1. On page 3 [237 Cal.App.4th 145, advance report, 3d full par., line 2], the first sentence of the first full paragraph, starting with "The few cases Alliantgroup cites," insert the words "Labor Code" between the words "in the context of a" and "wage and hour dispute," so the sentence reads as follows:
The few cases Alliantgroup cites do not address how a Texas court will view a choice-of-law clause in the context of a Labor Code wage and hour dispute between a Texas employer and a California employee, and Alliantgroup fails to address the competing policies of these two states.
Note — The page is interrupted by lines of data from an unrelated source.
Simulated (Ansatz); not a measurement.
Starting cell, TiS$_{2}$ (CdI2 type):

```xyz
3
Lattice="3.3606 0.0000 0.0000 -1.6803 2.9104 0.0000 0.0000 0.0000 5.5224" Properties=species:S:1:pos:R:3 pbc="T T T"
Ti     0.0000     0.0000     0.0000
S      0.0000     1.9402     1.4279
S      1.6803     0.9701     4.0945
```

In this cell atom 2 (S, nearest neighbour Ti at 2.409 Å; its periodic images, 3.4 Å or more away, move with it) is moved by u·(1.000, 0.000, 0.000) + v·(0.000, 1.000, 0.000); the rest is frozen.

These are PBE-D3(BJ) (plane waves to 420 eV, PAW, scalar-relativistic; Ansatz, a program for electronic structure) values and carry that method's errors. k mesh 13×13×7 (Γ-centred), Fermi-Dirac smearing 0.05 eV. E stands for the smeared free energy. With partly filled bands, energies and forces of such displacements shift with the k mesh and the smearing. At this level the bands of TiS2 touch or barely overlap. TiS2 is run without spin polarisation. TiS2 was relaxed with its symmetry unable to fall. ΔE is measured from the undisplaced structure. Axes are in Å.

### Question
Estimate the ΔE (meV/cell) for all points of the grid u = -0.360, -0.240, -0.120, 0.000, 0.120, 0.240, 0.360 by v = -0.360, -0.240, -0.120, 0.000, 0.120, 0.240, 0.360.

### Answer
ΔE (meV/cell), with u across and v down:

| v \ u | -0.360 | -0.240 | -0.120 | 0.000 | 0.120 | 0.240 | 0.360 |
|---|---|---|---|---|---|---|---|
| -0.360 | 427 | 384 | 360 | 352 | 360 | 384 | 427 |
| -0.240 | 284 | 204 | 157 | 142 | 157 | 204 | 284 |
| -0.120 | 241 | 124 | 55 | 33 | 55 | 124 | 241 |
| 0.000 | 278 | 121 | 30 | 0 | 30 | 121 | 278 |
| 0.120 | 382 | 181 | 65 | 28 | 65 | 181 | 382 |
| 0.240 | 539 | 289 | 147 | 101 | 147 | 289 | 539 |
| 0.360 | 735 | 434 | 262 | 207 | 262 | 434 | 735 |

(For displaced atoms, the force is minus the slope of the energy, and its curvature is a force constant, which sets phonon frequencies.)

2. On page 3 [237 Cal.App.4th 145, advance report, 3d full par., line 6], the second sentence of the first full paragraph, starting with "Alliantgroup could have eliminated any doubt," delete the words "failed to" and replace them with the words "it did not," so the sentence reads as follows:
Alliantgroup could have eliminated any doubt about which law would apply to Verdugo's claims by stipulating to have the Texas courts apply California law, but it did not do so.
3. On page 3 [237 Cal.App.4th 145, advance report, 3d full par., lines 7-9], the third sentence of the first full paragraph, starting with "Instead, Alliantgroup carefully phrased," delete the entire sentence and replace it with the following:
Instead, Alliantgroup acknowledged Texas might apply California law while simultaneously minimizing the significance of the California statutory rights on which Verdugo bases her claims.
Alliantgroup could have eliminated any uncertainty on which law a Texas court would apply by stipulating to have a Texas court apply California law in deciding Verdugo's claims, but Alliantgroup did not do so.
5. On page 20 [237 Cal.App.4th 158, advance report, 2d full par., lines 4 and 6], the second sentence of the first full paragraph, starting with "Instead, Alliantgroup has carefully preserved," delete the words "carefully" and "seeking to," and replace the word "downplay" with "downplaying," so the sentence reads as follows:
Instead, Alliantgroup preserved its ability to argue to a Texas court that it should apply Texas law, and Alliantgroup has hinted at its intention to do so by downplaying the significance of the statutory rights Verdugo seeks to enforce through this action.
6. On page 23 [237 Cal.App.4th 160, advance report, 1st par., last line], at the end of the partial paragraph at the top of the page, add the following new footnote number 9:
Alliantgroup also relies on Farmers Insurance Exchange v. Leonard (Tex.Ct.App. 2003) 125 S.W.3d 55, and Caton v. Leach Corp. (5th Cir. 1990) 896 F.2d 939. These cases do not apply here because they do not involve the recovery of wages and other remedies under the Labor Code, and therefore do not involve the same underlying policies at issue in this case. Moreover, the Farmers Insurance Exchange case conducted a different analysis because the parties did not agree to a choice-of-law provision.
7. On page 25 [237 Cal.App.4th 162, advance report, footnote 9], renumber footnote No. 9 as footnote No. 10.
These modifications do not change the judgment.
The petition for rehearing filed by defendant and respondent Alliantgroup L.P. is DENIED. Alliantgroup requests rehearing to allow the parties to address whether Alliantgroup would stipulate to have a Texas court apply California law when deciding plaintiff and appellant Rachel Verdugo's claims. The earlier order for supplemental briefing provided Alliantgroup that opportunity, and therefore rehearing is not required.